In particular, if you’re applying for a short-term seasonal role, it’s not uncommon for employers to opt for group interviews. These businesses are typically looking to sign up multiple staff for similar roles quickly, and so a group interview is an efficient way to find hires simultaneously.
It’s important not to confuse a group interview with a panel interview. Panel interviews involve multiple staff from the organisation, rather than multiple candidates (although you can have group interviews that involve a panel of hiring managers as well).
How do group interviews typically work?
Depending on how the hiring manager prefers to run things, group interviews typically involve one of two overall approaches. Either, they’ll ask one question and go around the group and get everyone to answer it individually, or they’ll target specific questions at specific candidates.

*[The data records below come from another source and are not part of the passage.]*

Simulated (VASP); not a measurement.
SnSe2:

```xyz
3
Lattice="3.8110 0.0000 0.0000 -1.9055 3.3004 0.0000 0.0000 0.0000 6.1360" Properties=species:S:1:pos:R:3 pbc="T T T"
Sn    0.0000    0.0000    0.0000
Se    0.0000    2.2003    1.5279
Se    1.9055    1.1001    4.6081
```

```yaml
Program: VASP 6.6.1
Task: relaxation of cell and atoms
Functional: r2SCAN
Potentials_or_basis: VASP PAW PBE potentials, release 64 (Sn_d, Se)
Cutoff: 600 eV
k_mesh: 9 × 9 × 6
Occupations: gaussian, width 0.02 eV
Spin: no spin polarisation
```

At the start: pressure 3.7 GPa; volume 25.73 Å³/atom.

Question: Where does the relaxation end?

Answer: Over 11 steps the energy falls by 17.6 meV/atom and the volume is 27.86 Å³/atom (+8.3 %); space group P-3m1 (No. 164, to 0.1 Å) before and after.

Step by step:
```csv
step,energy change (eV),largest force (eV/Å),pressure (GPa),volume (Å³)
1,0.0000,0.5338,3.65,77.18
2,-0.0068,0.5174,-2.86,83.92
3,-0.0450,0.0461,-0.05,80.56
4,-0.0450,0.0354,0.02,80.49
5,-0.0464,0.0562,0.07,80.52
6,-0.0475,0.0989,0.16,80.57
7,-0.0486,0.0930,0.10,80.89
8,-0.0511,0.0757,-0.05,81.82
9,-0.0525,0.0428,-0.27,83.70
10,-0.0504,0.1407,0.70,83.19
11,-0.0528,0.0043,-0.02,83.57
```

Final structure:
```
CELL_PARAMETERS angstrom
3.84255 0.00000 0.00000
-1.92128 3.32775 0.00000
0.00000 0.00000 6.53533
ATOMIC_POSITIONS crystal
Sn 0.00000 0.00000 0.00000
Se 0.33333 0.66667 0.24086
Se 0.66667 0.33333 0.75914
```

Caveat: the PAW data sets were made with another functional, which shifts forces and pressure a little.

It’s also common for the interviewer to ask the candidates to divide into groups and ask them to work on a task or a problem together. For example, in a call centre interview, you might be asked to divide into groups and discuss how you’d deal with a very unhappy customer who’s received the wrong product and is threatening to discontinue patronising your business. These types of behavioural interview questions are very common in group interviews, and serve a double purpose. Firstly, shockingly, they want you to come up with a good answer that shows that you would know how to deal with this situation. However, just as important, the interviewer is interested in how you interact with the others in your group. This will give them a good idea of the strength of your soft skills, which are important both to how you’ll work with your colleagues, but also to your customer service skills in roles where this is important.
Group interviews can be daunting, but your preparation will be much the same as for a 1:1.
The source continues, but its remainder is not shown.